Simulating Outer Barrier Failure

If you specify the Number of Barriers for your Source to be either "single;" or "double", the Outer Barrier… button will be available on the Source dialog.

The Outer Barrier… button accesses the following dialog for defining the outer barrier failure modes:

Failure modes can be added and deleted using the Add Failure Mode and Delete Failure Mode buttons.  You can move between existing failure modes using the Previous Mode and Next Mode buttons at the top of the dialog.

Every failure mode requires at least three inputs: the Effective Time, the Probability, and the Distribution:

Effective Time:  A failure distribution is defined with respect to time (it is a frequency distribution in time).  The Effective Time provides a mechanism by which you can dynamically delay, speed up, or slow down the failure rate.  The default value is the elapsed time (Etime), which implies that the failure distribution starts at the beginning of the simulation and is not modified during the simulation in any way.

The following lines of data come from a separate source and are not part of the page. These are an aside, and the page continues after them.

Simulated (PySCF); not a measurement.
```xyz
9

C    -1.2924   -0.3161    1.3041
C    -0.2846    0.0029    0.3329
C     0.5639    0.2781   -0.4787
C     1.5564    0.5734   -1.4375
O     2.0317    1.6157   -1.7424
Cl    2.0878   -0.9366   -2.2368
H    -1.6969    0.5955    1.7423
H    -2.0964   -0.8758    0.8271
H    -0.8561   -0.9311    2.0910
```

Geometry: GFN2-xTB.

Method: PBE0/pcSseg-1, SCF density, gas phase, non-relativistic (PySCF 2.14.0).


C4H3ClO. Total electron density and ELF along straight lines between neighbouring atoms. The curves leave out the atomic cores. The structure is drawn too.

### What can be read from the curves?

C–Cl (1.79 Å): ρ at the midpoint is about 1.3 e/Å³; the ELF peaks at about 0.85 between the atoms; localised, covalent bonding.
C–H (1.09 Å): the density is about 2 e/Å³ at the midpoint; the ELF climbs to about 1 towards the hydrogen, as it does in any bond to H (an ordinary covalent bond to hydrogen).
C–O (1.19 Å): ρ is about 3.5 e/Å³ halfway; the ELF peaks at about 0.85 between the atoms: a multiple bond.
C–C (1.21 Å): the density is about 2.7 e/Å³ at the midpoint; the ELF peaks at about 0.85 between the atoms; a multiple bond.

Probability: This is the probability that the mode is active for a given package (i.e., only a small number of the packages may be susceptible to a particular failure mode).  For example, while all packages may be vulnerable to uniform corrosion, only a small percentage may be vulnerable to a failure mode associated with faulty construction (e.g., bad welds).  Put another way, if a barrier had only a single failure mode which had a probability of 0.5, by the end of the simulation, only 50% of the packages would have failed. The default probability for a failure mode is 1 (all packages are susceptible).  Note that the probability should not be specified as a function of time (if it is, its initial value will be used).

Distribution:  This is a list box with five options: Uniform, Weibull, Exponential, User-Defined, and Immediate.  These define the shape of the failure distribution.  Each type of failure distribution requires some parameters (e.g., a Uniform requires one parameter, a Weibull requires two, etc.).  These additional inputs appear in the box directly below the Distribution field labeled "Failure Mode Definition".

One very important point to note regarding the Outer barrier is that package failure is discretized.  That is, GoldSim fails packages discretely and does not fail fractional packages.  Hence, if you defined a uniform failure distribution over 10 years (i.e., the packages fail at a uniform rate), and there were only 20 packages in your Source, the cumulative amount of mass exposed at the Source would look like this:

The line is jagged because the packages fail discretely.

   Warning: If your run a Deterministic (rather than probabilistic) simulation, the package failures will not follow the specified distribution.  Rather, they will all fail at the same time (the expected value of the distribution).